There is no age to fall in love with chocolate. But we hardly know about it. In fact, the history of our dark lovable sumptuous desire is interesting. The cacao tree was first found to be useful for its seeds about two millennia ago. Early Central Americans and Mexicans used the seeds from the cacao tree to make a drink that tasted bitter, not sweet. Only the important people could drink it. The common, average people could not. The word for "chocolate" in almost every language comes from its name in the Nahuatl language of Mexico, chocolatl.
Later on, this drink was made sweeter and made into the treat that is known today as hot chocolate. It was made popular by Spanish explorers who brought it from North America to Spain. When chocolate was sweetened and made into candy, it became a very popular treat for many Europeans. At first, only the rich could afford chocolate. Now, the story is otherwise. Cacao trees grow in the tropics, and most cocoa today is made in Africa. Some is made in India.
Spoilt For Choices
“There are various types of chocolates having different flavor as different people have different likings viz. Dark Chocolate, Milk Chocolate, White Chocolate, Gianduja Chocolate, Couverture Chocolate, Unsweetened Chocolate, Bittersweet Chocolate, Sweet Dark Chocolate and Semi-sweet Chocolate,” says Mr. Anshul Lal, the owner of the restaurant, Cocoa by Belgique. Of course, we could also include gourmet, organic, Belgian, Swiss, and other terms when referring to varieties of chocolate, realistically though, all of these will basically fall in one of the types of chocolate categories above, explains, Mr. Surender Sarola, Senior Chef, Urban Pind - The Urban Bar.
Chocolate is a mixture of Cocoa, powdered sugar and Cocoa butter. The several types have a different proportion of cocoa used in a particular preparation. Executive Sous Chef of The Metropolitan Hotel, Mr. Tarun Kapoor says, “Chocolate classification on the basis of the sweetness is classified as sweet chocolate, semi sweet and bitter chocolate. These types are distinguished by the sugar contents in them.”
Trends In The Offing
While the growth in the chocolate candy category is flat, the gourmet chocolate sub-category is experiencing increased sales, driven in part by the health and wellness trend. The trend in gourmet chocolate mirrors the trend toward increasing personalization of gourmet coffee drinks popularized by Starbucks.

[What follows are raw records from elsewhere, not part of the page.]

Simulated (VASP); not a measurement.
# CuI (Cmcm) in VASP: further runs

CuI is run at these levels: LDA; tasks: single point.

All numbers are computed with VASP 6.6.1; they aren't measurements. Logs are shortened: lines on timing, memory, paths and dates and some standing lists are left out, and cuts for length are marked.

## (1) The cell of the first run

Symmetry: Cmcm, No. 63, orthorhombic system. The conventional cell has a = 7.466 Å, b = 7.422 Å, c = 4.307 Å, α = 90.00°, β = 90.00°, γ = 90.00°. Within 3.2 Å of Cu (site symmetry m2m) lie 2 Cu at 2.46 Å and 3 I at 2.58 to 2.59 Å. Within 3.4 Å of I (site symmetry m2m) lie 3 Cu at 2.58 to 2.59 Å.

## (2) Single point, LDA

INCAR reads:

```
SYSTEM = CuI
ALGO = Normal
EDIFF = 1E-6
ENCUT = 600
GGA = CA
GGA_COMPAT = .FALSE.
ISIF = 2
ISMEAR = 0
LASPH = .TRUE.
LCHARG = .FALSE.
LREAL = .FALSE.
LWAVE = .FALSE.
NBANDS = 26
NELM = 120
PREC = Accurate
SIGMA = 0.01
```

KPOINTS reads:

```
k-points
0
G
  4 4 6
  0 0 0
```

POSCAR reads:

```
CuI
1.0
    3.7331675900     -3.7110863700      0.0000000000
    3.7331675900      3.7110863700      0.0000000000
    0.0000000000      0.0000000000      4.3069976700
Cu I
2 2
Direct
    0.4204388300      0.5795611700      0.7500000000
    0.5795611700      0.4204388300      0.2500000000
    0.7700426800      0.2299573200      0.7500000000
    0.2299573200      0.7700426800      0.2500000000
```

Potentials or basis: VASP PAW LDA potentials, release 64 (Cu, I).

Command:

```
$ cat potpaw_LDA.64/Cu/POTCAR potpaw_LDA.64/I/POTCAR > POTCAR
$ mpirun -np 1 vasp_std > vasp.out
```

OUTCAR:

The most popular flavors of chocolate in the market are Fruity and Nutty ones. “The fruit flavored chocolates generally consist of dried raisins, plums, berries and tropical fruits whereas the chocolates with the nutty flavors generally consist of nuts like almonds, cashew, hazelnut, etc. However liquor chocolate is also gaining a lot of prominence in the Indian market,” points Mr. Lal. “It is totally dependent on the taste what a consumer likes and the normally the flavors which are demanded in all seasons are Mint, Dark, Liqueur and Milk,” adds Chef Sarola. “Caramel is the most popular flavor in the market which are liked by all the age group of people,” opines Mr. Ashish Bhayana, Director, Trance by Lemon Twist, Noida.
Sinful Business
Chocolate making is a great way to rake in moolah. Mr. Bhayana says, “In our country nine out of 10 people love chocolate and it is very popular amongst all age-groups. It is a lucrative business with the right investment and pricing the whole year round.” Keeping current scenario in mind, says Chef Sarola, the demand of chocolate has always been on rise ensuring you a lasting impression. Chocolate as a business has opened new dimensions and is giving birth to the creativity. Nowadays huge varieties of chocolates are available over the shelves in various supermarkets, shopping malls and pastry shops and star hotels. More and more people are investing in chocolates and are yielding handsome profits. “Some of my friends who are well established and known Chefs in the pastry trade are also inclined towards the chocolate business and are coming up with their own chocolate studios where even the chocolates are tailor made according to the specification of the buyer,” comments Chef Kapoor.
The chocolate business depends upon a number of factors, like the quality and availability of cocoa beans, demands of the market, tariffs and duties (mainly cocoa beans) on the ingredients that need to be imported, etc. Since chocolate has always been in demand, especially in Europe and Equatorial zones where cocoa beans are abundantly found, the chocolate business remained quite strong. But with new and innovative ideas coming up and people ready to experiment with chocolate, the business has gained a new found interest. “Talking about the chocolate market in India has a production volume of 30,800 tons. The Indian chocolate market is valued at Rs 6.5 billion a year. Therefore the Chocolate business is certainly booming in India,” asserts Mr. Lal.
International Consumption
Different people have different views about international chocolates consumption. Mr. Bhayana says, “Internationally, more consumers are becoming attracted to dark chocolate on account of its health benefits, while ethical concerns have increased demand for organic and Fairtrade chocolate, all of which tend to be positioned at the premium end of the market. There is no doubt that there has been a change in liking of different kinds chocolates but the craving for chocolate is dominant everywhere whether be it national or international.”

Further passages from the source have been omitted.